Hi Joe,

In a message dated 2009.11.08 12:14 -0500, Joe Smith wrote:

... "Border" is not an independent entity from "Area"; on the
contrary, "Paragraph area" is bounded by the paragraph borders, and
"Page area" is bounded by the page borders. because the selection
set is not orthogonal, the model doesn't compute; it runs into
problems.
...
The 'border' here is not really a border in the sense most people
would get from seeing the word. Instead, here it refers to the space
between the paragraph margins and the page margins. So it is an area,
although in many cases it has zero width because the paragraph
margins extend out to the page margins. ...

Ahh! Thanks for that clarification!


... The menus may suggest that a caption is something you somehow
"add to" an image, but that is not the case. The image and the
caption (and the frame around them) are completely separate entities
at the document level.

That's true, in Writer's design. [I appreciate design generality as much as anyone, but it can be carried to unproductive lengths. A caption is an attribute of the picture it captions; without the picture, the caption is meaningless. (That's why Writer adds the frame.) That said, I recognize this is the place to talk about how OO works, not how it should work.]


You can separate them by cut/paste and distribute them over the whole
document, if you like.

But if you cut the caption from a picture (frame) and paste it elsewhere, does it retain the property of "caption" - or is it just unassociated text?

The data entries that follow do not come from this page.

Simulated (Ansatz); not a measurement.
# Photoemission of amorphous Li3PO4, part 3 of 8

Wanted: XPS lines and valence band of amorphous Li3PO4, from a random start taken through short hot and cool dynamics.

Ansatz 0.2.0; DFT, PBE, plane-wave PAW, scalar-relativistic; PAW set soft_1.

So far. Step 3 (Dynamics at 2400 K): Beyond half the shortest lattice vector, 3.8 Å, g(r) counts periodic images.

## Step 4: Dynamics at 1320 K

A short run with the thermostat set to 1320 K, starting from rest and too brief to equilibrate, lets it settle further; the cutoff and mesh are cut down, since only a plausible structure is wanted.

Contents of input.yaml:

Writer adds the frame and puts the components together because it is
a common way of laying out captioned objects. It's not the only way
to do it; it may not even be the best way. It may not fit your
document layout, but you are free to rearrange the components however
you like.

The spatial association of picture and caption is not just a common way of laying out captioned objects. We are not talking about machine semantics here. The caption, an attribute of the picture, is spatially associated so that we can read the caption while studying the picture. It is such an inherent and necessary association that Writer adds the frame to enforce it. That spatial association is implicit in the word "caption", and is the difference between a caption of a picture and more general comments about the picture.


I believe (but I haven't checked) that you can make your own fully-functional captions without using the Insert > Caption menu at
all.

Yes, as I understand it, that is essentially Andrew Pitonyak's method - though it seems to me he does that primarily to compensate for Writer's weakness in handling graphics.